Discover more from Notes On Being Human
What game are you playing?
Riffs on a Naval Ravikant tweet
I recently read a tweet by one of my favourite people on Twitter, Naval Ravikant on the danger of playing status games instead of wealth games.
Seek wealth, not money or status. Wealth is having assets that earn while you sleep. Money is how we transfer time and wealth. Status is your place in the social hierarchy.
It’s a whole thread titled, “How to get rich (without getting lucky),” and worth taking the time to read, and that tweet is the second. He goes on to say:
Ignore people playing status games. They gain status by attacking people playing wealth creation games.
Whatever your thoughts on wealth, I think the point about status is worth thinking about.
If you think of wealth as being paid for creating stuff people value (although he defines this more specifically), and status as your position in a social hierarchy, a few things come out.
One is that wealth is outward focused: for people to pay you for whatever you create, it has to be stuff they consider valuable. (Ethical wealth, I mean, of course!) They determine that, not you. It’s not about how much work you feel like you put in, it’s how valuable people consider that work to be. If you make money off a book, a movie, an app, you’ve basically been paid for creating value. It’s all about the value. The money (in this sense) is simply people putting their money where their mouth is (as against merely saying your work is valuable).
Status, however, is inward-looking: it’s not about others, it’s about me. It’s about do others like me, do they accept me as one of the group, do they think I’m important, maybe even recognise me as something of a leader? If they like me, then I get to be higher status, or at least not be lower. It’s all about my position.

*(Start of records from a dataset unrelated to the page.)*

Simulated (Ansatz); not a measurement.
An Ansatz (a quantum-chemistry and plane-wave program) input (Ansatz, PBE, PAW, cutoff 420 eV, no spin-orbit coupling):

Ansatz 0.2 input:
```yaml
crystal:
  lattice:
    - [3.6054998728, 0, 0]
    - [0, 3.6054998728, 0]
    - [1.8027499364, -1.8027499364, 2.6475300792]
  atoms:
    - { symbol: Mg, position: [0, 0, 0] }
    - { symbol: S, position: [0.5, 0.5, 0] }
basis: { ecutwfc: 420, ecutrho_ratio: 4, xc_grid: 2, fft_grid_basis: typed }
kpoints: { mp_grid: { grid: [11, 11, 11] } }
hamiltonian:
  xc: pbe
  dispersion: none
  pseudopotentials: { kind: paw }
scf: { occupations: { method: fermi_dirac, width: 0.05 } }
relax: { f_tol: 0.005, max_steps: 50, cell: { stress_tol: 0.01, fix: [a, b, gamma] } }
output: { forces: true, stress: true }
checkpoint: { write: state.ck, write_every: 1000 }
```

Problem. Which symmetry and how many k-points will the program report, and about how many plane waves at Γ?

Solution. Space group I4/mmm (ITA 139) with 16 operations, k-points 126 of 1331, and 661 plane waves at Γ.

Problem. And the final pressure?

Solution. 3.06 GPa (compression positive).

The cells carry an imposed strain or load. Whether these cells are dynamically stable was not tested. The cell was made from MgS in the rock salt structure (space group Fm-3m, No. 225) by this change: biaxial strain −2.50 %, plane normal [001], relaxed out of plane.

As Naval put it elsewhere, you can fight for bigger slices of the cake (because status requires someone to be below for another to be above) or you can work to create a bigger cake which allows bigger slices in general.
To put it another way, you can be creating value for others (that they’re actually willing to part with monetary value for), or protecting your status (that you’re rewarded with higher status for).
A helpful way to think about which is which, though, is are you more concerned about people’s response to your work (value creation) or your person (status protection)?
Of course we all have to do both to varying degrees, but which of the two is more important to you? And it’s easy to tell ourselves of course we really want to create value, but it’s important to be honest with ourselves. Heck, making money itself is often a status game.
Ultimately, though, what’s our main driver: how people rate us or how they rate our work? And when they don’t like our work do we take that as a sign to do more work or do we make that also a status thing? Are we really working for status? In our interactions, online, on social media and online, are we playing status games or creating value?
Overall the categorisation isn’t very precise — even problematic in some ways — but I still think it’s very useful, especially in the questions it raises and how those can help us think about how we work and exist in the world.
What are your thoughts on this? Do you find it useful, yourself? If not, why? And if you do, which do you find yourself caught up in more?